A stronger U.S. dollar is creating a virtual "sale" on American vacations and purchases in places including Europe and Japan. But the discount will seem deeper for some than others, as the euro falls to its lowest level in nine and a half years.
"Americans traveling to Europe will feel like everything is on sale," said Morningstar economist Francisco Torralba. "But how deep the perceived sale is will depend on how long it was since the last time they were there."
For example, somebody who traveled to Europe last June will see that goods and services are 10 to 15 percent cheaper at most. But European retailers, especially those that cater mostly to tourists, may mark up their prices to account for the fact that the spending power of many visitors has increased, Torralba said. The 10-15 percent 'sale' is an upper bound: most visitors will likely see smaller price reductions.
American tourists are heading into the peak European spring season at the "perfect" time, said Josh Wyatt, chief strategic officer at upscale Generator Hostels.
"Finally Europe is on sale for Americans suffering from a previously weak dollar," he said.
Consumers won't immediately notice cheaper imported goods. The vast majority of the goods, by value, that the U.S. imports from Europe are industrial products: machinery, chemical products and related items.
"So U.S. consumers will not see much difference in the cost of their typical shopping basket," Torralba said.
Bankrate.com's chief financial analyst Greg McBride said the stronger dollar is noticeable in other countries, including Japan. Last year, the Japanese yen fell 12 percent against the dollar. The Russian ruble fell more than 40 percent against the dollar last year.

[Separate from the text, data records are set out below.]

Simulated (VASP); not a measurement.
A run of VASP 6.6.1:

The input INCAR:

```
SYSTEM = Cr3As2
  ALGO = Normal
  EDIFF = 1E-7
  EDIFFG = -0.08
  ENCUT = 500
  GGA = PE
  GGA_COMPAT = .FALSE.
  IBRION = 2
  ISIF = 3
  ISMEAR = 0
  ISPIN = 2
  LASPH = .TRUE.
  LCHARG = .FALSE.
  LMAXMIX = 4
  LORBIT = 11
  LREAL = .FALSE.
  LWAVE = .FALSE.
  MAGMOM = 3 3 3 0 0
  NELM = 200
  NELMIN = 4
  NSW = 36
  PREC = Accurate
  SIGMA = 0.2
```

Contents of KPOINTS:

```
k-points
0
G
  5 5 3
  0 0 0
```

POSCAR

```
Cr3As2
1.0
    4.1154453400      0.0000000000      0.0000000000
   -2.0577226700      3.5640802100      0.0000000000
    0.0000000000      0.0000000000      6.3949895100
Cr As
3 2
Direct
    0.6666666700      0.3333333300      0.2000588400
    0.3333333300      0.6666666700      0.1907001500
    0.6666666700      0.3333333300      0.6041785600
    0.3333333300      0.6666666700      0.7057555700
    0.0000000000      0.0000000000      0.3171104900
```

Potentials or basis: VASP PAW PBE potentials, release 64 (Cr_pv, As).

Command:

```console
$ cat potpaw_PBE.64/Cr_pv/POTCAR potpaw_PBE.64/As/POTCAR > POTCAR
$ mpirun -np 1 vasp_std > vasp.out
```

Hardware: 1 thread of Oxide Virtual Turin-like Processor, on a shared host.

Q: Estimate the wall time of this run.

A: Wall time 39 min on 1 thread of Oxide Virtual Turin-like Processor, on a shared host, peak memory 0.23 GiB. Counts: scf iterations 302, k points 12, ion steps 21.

"Foreign economies are weak and central banks are planning to stimulate their economies, which tends to weaken their currency," McBride said.
So should Americans book that travel abroad right now?
"If you have been eyeing this trip and saving for it for a few years, the timing is great," McBride said. "But the movements in the currency don’t justify piling on debt for a vacation you can’t really afford."
Barry Bosworth of the Brookings Institution said the euro's exchange rate isn't in the range where it will have a big impact on U.S. trade.
"The change in Japan is much more dramatic, but for some reason it has not yet had a big trade effect," he said, adding that exchange rate changes have a lagging effect on trade and they are complicated by the fall in energy prices.